Tuesday, June 30, 2009

Harrow Deck

One of the recurring themes that runs through the whole CotCT AP is the Harrow Deck. The Harrow Deck is Paizo's equivalent of a Tarot deck, used by the Varisian people (thinly veiled Gypsies) for fortune telling as well as to play a card game called Towers (much as the historic tarot was used for gaming, and still is in some European countires).

I've got no problem with the Harrow deck. I think it's great thematically. Paizo makes an actual Harrow deck if you are into props (and I certainly am), but the adventure includes methods to simulate a deck using regular playing cards or even die rolls.

The problem with using the Harrow deck with 4E is that the deck is built around the traditional 9 alignments of previous editions. There are 6 suits of cards based on the six attributes (which remain the same in 4E), and each suit contains 9 cards based on the 9 alignments (which 4E has reduced to 5, dropping Chaotic Good, Neutral good, True Neutral, Neutral evil, and Lawful evil). The suggested system for doing card readings given in Edge of Anarchy even relies on a spread based on the 9 alignments and comparing the card's alignment with it's position in the spread to see if it is "misaligned" (reversed in normal Tarot parlance, although the neutral cards in Harrow don't have a "misaligned" reading). I happen to like the new streamlined alignment system (especially the "unaligned" option), but it makes using the Harrow deck with 4E somewhat problematic.

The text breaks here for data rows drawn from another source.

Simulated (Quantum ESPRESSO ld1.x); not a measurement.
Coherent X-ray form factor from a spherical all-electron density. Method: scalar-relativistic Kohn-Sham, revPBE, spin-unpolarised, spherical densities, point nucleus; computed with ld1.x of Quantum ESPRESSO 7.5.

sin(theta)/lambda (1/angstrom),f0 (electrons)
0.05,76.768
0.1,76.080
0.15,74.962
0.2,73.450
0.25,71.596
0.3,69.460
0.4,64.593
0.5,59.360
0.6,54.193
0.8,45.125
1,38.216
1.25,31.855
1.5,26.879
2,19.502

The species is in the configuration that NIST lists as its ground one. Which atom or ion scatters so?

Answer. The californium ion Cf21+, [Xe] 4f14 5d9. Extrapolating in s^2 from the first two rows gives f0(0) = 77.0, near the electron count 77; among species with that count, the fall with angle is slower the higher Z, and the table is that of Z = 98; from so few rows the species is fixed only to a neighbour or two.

The Harrow desk is pretty central to the AP, with a reading occuring at the begining of most adventures, and "haunted" deck acting as a sort of "DMPC" throughout the path so that the DM can provide the players with hints, etc. Each adventure in the AP is tied thematically to one of the suits of the deck, and PCs get "Harrow Points" that they can use to re-roll rolls related to the suit/attribute which is the focus of each adventure. Given how central the deck is to the AP (and how much I like Tarot anyway), I'm loathe to drop it.

The easiest solution is to just use the Harrow system as presented in Edge of Anarchy without modification. Only the DM has to know about or deal with the 9 alignments. The players don't actually need to hear references to the alignments when the deck is used in play. This is easy, but I think it could create some disjunct for 4E DMs, especially those not familiar with the earlier alignment system.

Another option is to try and rework the reading spread to reflect the 5 new alignments, and possibly change the "alignment" of the individual cards as well. This is a bit of work (although very doable), but I think it would feel pretty kludged in use.

What I will probably go with is reworking the spread to drop all refernce to alignment at all. I'll keep the association of suits with atributes, and even the Harrow Point idea and the attendent re-rolls, but scrap the alignment stuff. The tricky part in this option is how to decide if cards are "misaligned" (I'm inclinced to go with the traditional tarot method in which the card is reversed if it is upside down to the reader, but this leaves the problem of the neutral cards which have no "misaligned" reading - I guess I'd just use the standard reading whichever way the were turned).

All in all, a minor problem that is more an issue of "feel" than mechanics, so I'm not giving up yet :)


  1. I was leary of the Harrow deck at first. I decided that in my game I wouldn't be using the mechanical aspect of the Harrow deck that I would just piece together a reading that I thought would foreshadow the events to come. In retrospect I should have tied this to a skill check to allow people some insight into the imagery that I was using. Since my players have trouble initiating roleplaying amongst themselves, they rarely discussed the Harrow readings and what they might have meant.

    It is possible to give them mechanical bonuses tied to their understanding of the Harrow readings. Perhaps allow them small bonuses to various skill checks and initiative checks when they witness events foreshadowed by the Harrow reading and if a player gets excited about it and starts becoming proactive give a larger bonus.

  2. Those are good ideas. I do want to give some mechanical benefit from the harrow reading, but I want to minimize the random element of the system as written in the adventure. I'll probably give everyone the same number of "harrow points" and a list of situations they can be used in.